Two effects distinguish tsunami velocities from the background: (a) velocities in neighboring bands are strongly correlated after the arrival of the tsunami, (b) the velocity oscillations are clearly visible above the background. These effects appear to be characteristic of tsunami band velocities, as they occur in all the tsunami radar data that we have analyzed, see [15]. They form the basis of a simple pattern detection procedure. At a given time, a factor (which we call the q-factor) is defined which signals the tsunami detection when it exceeds a preset threshold. See [15], Section 3.3 for a description of the detection method.

5.1. Site-Evaluation Method

To evaluate a site for tsunami detection, initially, the radar system is run for an extended period of time to generate a suite of measured radar spectra. Tsunami detection software is then used to calculate q-factors. From this, we form an estimate of the q-factor values observed in the absence of tsunamis. Next the PDE-simulated radial velocities obtained over a 5-h time period are converted to band velocities (V_Sim).

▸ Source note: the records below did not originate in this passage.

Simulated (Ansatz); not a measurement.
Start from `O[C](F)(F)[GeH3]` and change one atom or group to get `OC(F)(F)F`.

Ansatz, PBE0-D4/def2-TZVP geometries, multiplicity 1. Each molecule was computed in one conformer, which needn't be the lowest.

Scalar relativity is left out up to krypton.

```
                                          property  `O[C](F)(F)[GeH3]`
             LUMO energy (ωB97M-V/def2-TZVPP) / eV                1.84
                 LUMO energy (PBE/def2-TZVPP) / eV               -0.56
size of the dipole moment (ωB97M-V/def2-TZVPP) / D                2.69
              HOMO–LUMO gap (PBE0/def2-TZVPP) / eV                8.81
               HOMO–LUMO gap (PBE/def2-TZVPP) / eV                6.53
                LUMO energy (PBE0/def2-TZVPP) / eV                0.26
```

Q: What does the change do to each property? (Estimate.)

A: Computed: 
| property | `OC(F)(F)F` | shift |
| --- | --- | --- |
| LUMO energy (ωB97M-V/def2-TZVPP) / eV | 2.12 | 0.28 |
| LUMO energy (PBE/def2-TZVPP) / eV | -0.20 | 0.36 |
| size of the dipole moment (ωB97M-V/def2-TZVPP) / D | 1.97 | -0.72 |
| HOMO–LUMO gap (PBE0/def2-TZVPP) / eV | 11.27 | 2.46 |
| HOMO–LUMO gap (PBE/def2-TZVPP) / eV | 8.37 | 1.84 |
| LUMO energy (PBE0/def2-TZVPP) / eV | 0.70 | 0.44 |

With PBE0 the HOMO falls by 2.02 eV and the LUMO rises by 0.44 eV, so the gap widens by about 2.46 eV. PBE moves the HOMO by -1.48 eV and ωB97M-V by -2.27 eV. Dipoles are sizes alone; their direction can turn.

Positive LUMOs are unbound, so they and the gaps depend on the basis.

Then the following steps are carried out for sliding 5-h time periods to estimate the size of an approaching tsunami required for detection at the test site.

Step 1: The test site is assumed to be operating in its normal current-mapping mode acquiring radial velocities, which are converted to band velocities V_Site over the 5-h time period.

Step 2: The reference set V_sim are multiplied by a factor F and added to V_Site to produce combined velocities V_comb, which are analyzed to produce q-factors, using the tsunami detection algorithm. This is repeated for a range of increasing values of the factor F, representing increasing tsunami intensity. The minimum value of F (F_detect) is sought that will lead to detection of the q-factor peak. Tsunami heights corresponding to the q-factor values F_detect are then calculated. These define the minimum height of a tsunami that can be detected at that radar site.

Step 3: The warning time provided by each band with a detection is calculated from (2).

Step 4: Steps 1–3 are repeated using a sliding 5-h time window that can run in the background of an operating HF radar system. This provides results over an extended time period which can be used to estimate the q-factor threshold for defining a detection.

Tsunami periods typically lie between 10 and 40 min. This requires real-time sampling and processing of received HF radar echo every 2 min. The tsunami detection method used at present analyzes band velocities over four adjacent time intervals and four adjacent bands. It can therefore be applied independently of the tsunami period.

5.2. Application of the Site-Evaluation Method at BRNT

We now give an example of application of the evaluation method at BRNT. Initially, tsunami detection software was run with measured radar spectra for a 24-h time period from 29 September 2019, 18:00 to 30 September 2019, 18:00. The resulting q-factors obtained were less than 200. The threshold q-factor value defining a tsunami detection was then set to 400.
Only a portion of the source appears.